The first test set called test set A, consists of 28,028 utterances filtered with the G.712 characteristic using four different noises, namely subway, babble, car, and exhibition hall. In total, this test set consists of 28 subsets where the noises are added at seven different SNR levels (clean, 20, 15, 10, 5, 0, and −5 dB). Test set A contains the same noises to those used in the multi-condition training set; this leads to a high match between training and test data. The second test set called test set B, which is created by the same way as test set A (i.e. same clean utterances filtered with the G.712) but by using four different noises, restaurant, street, airport, and train station. The third test set called test set C contains 14,014 utterances distributed into 14 subsets, where two different types of noises are considered, subway and street. In test set C, speech and noises are first filtered with the MIRS (i.e. in order to simulate the frequency characteristics received from the terminal device), and then these noises are added at different SNR levels (clean, 20, 15, 10, 5, 0, and −5 dB). Furthermore, a full description of AURORA-2 database is given in Hirsch & Pearce (2000).

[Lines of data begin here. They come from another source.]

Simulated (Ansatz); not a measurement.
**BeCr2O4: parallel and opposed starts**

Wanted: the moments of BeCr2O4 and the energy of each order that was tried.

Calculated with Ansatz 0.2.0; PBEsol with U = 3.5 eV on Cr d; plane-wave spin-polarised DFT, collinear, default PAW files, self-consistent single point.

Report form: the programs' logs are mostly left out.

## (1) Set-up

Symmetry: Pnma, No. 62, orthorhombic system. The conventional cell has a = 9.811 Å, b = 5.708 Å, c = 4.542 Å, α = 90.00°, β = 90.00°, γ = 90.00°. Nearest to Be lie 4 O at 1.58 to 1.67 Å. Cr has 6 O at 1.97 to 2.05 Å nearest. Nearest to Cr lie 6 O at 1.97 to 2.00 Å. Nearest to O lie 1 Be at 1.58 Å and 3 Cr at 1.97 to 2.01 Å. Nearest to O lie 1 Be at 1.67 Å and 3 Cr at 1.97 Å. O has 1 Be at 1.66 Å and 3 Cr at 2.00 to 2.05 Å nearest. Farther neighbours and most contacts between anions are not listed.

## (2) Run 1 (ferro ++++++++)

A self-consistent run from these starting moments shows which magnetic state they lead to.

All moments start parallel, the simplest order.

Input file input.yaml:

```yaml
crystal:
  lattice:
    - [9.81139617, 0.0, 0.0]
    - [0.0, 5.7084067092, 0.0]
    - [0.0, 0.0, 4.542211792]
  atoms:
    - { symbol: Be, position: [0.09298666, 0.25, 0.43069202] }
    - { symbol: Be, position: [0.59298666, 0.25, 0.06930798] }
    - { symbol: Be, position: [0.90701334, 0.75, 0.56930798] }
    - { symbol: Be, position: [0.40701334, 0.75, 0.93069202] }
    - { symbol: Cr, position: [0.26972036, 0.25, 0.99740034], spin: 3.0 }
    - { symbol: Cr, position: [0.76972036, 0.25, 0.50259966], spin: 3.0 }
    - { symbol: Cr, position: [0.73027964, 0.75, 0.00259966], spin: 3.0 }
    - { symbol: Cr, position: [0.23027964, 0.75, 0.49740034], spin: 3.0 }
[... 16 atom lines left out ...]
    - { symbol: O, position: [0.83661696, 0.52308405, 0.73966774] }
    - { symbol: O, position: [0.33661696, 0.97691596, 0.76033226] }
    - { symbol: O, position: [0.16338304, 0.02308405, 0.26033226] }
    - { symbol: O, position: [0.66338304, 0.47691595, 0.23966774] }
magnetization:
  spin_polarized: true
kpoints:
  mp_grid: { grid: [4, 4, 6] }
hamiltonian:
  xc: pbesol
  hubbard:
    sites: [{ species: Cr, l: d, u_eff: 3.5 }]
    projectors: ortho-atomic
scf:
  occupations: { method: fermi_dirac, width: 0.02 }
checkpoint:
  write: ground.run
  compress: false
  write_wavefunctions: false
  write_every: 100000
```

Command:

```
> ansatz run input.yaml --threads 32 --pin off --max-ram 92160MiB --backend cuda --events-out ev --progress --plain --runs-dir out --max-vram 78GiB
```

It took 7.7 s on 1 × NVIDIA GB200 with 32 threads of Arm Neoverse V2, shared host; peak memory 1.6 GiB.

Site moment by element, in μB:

The HTK toolkit is principally designed for building HMM-based speech processing tools, in particular recognizers. It consists of a set of library modules and tools in C source code available from http://htk.eng.cam.ac.uk/. The tools provide sophisticated facilities for speech analysis, HMM training, testing, and results analysis. There are two major processing stages involved. Firstly, the HTK training tools are used to estimate the parameters of a set of HMMs using training utterances and their associated transcriptions. Secondly, unknown utterances are transcribed using the HTK engine.

In AURORA-2 task, the model set contains 11 whole word HMM models (digits 0 to 9 and “oh”) which are linear left-to-right with no skips over states, also known as Bakis topology (Bakis 1976). Two silence models are defined, i.e. “sil” (silence) and “sp” (short pause). The “sil” model has three emitting states and each state has six mixtures, while the “sp” model has only a single state. Each word model has 16 states with three Gaussian mixtures per state (in HTK structure, two dummy states are added at the beginning and at the end of the given set of states). Each Gaussian component is defined by the global means and variances of acoustic coefficients.

The overall Word Accuracy Rate (WAR) of recognition experiments, conducted on AURORA-2 task, using ETSI-AFE standard are summarized in Tables 1 and 2 (Hirsch and Pearce 2006). These experiments are performed on different training modes, with and without (i.e. baseline) MFCCs compression, and without including the optional VAD parameter.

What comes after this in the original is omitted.